Spassov, LSO, Järvi, Barbican Hall | Classical music reviews, news & interviews
Spassov, LSO, Järvi, Barbican Hall
Balkan fever proves dangerously contagious

The tabloids are getting shriller every day in their warnings about the army of Bulgarians and Romanians about to descend on British shores, so it’s probably lucky that none of their journalists was present last night at the Barbican to witness an Eastern European musical coup of deadly efficiency. Kristjan Järvi and the London Symphony Orchestra may have cleared the path with a little help from Enescu and Kodály, but it was Bulgarian virtuoso performer-composer Theodosii Spassov – playing an instrument no one had ever heard of – who routed us completely.

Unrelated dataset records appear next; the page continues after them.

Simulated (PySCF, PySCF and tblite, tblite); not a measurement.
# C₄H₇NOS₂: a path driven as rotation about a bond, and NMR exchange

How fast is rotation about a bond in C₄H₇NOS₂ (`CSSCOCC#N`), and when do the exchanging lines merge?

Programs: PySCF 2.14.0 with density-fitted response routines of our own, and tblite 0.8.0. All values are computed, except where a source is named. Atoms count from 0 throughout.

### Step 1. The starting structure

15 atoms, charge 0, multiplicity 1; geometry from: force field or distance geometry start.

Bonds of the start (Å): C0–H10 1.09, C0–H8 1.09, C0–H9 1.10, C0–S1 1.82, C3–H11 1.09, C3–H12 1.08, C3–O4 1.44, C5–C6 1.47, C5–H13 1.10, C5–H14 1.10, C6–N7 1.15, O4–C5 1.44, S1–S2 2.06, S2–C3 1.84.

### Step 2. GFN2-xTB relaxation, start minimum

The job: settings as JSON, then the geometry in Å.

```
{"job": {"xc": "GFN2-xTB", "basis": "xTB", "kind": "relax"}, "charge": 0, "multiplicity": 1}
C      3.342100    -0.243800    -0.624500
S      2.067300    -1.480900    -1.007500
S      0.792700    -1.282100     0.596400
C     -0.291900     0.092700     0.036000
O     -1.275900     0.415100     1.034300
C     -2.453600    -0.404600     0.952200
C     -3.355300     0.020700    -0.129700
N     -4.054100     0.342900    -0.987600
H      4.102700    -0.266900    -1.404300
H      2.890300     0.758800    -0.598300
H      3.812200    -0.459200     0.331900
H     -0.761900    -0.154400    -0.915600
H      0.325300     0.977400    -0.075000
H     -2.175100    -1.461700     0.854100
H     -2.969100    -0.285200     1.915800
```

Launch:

The kaval is a “chromatic, end-blown flute” traditionally used by shepherds across Hungary, Turkey, Greece and the present-day Eastern Partnership countries. But it’s safe to assume that none of their hemp-clad herders ever thought to use it quite as Spassov does. The instrument (played more like a clarinet than a contemporary flute) is open at both ends, which comes in handy when you fancy turning it around and blowing it the other way. If that wasn’t enough of a party trick, Spassov also scats (both directly into the kaval and in the more traditional way), sings, and – when doing none of the above – uses it as a percussion instrument.
No gypsy girl could gyrate more skilfully or enthusiastically for our pleasure than Järvi
Spassov has created an entirely new sound and life for this ancient instrument that sits somewhere between folk, film soundtrack and jazz. For anyone who has ever cringed at the try-hard paradox of a jazz flute, the kaval is a revelation – deeper, almost clarinet-like at the bottom, and breathy-flexible at the top. It’s a flute that has enjoyed too many cigarettes and too much sex, whose every colourful wheeze speaks of life lived. In case his credentials for musical cool were still in any doubt however, Spassov (pictured below) brought with him a duo of guitarists. Vlatko Stefanoviski and Miroslav Tadić led the way in the sequence of Spassov’s own orchestral arrangements that were the climax of the evening.
Ranging from folk-kitsch to syncopated jazz frenzy, with moments of Appalachian barn-dance jostling with muezzin-like calls from Spassov himself, this hotch-potch of miniatures was a dance-suite run wild. Acting more as ringmaster than conductor, Järvi throbbed and stamped with the rhythm, grooving along to guitar improvisations between coaxing the LSO strings into swooning action or deploying grenades of brass and percussion. I’m not sure it was all in the best taste, but it was so utterly unknown, so vehemently excellent, that it was impossible to muster rational thought for long enough to judge.
Billed as an evening of “Balkan Fever” (a designation more approximate than strictly accurate) we had opened with Kodály’s Dances of Galánta – a paprika-infused vision of tourist Hungary, all modal scales and exotic flourishes. No gypsy girl could gyrate more skilfully or enthusiastically for our pleasure than Järvi, nor could hope to entice more passion from the LSO, who were clearly enjoying themselves. No matter that the Kodály Variations on a Hungarian Folksong (“The Peacock”) and Enescu’s Romanian Rhapsody No 1 that followed offered more of the same, giving the impression that we’d strayed into the soundtrack of a 1950s MGM gypsy film, and cried out for a little bit of acerbic Bartók to balance the sooty-eyelashed string portamentos or twinkling-hipped flute sashays. We were all having far too good a time to care.
This wasn’t the kind of concert you’d want every night – altogether too rich, too sugary for everyday consumption. But once in a while a bit of indulgence is exactly what is called for, and last night the LSO were the answer to every craving neglected by a balanced London diet of briskly efficient orchestral standards and bracing contemporary fare.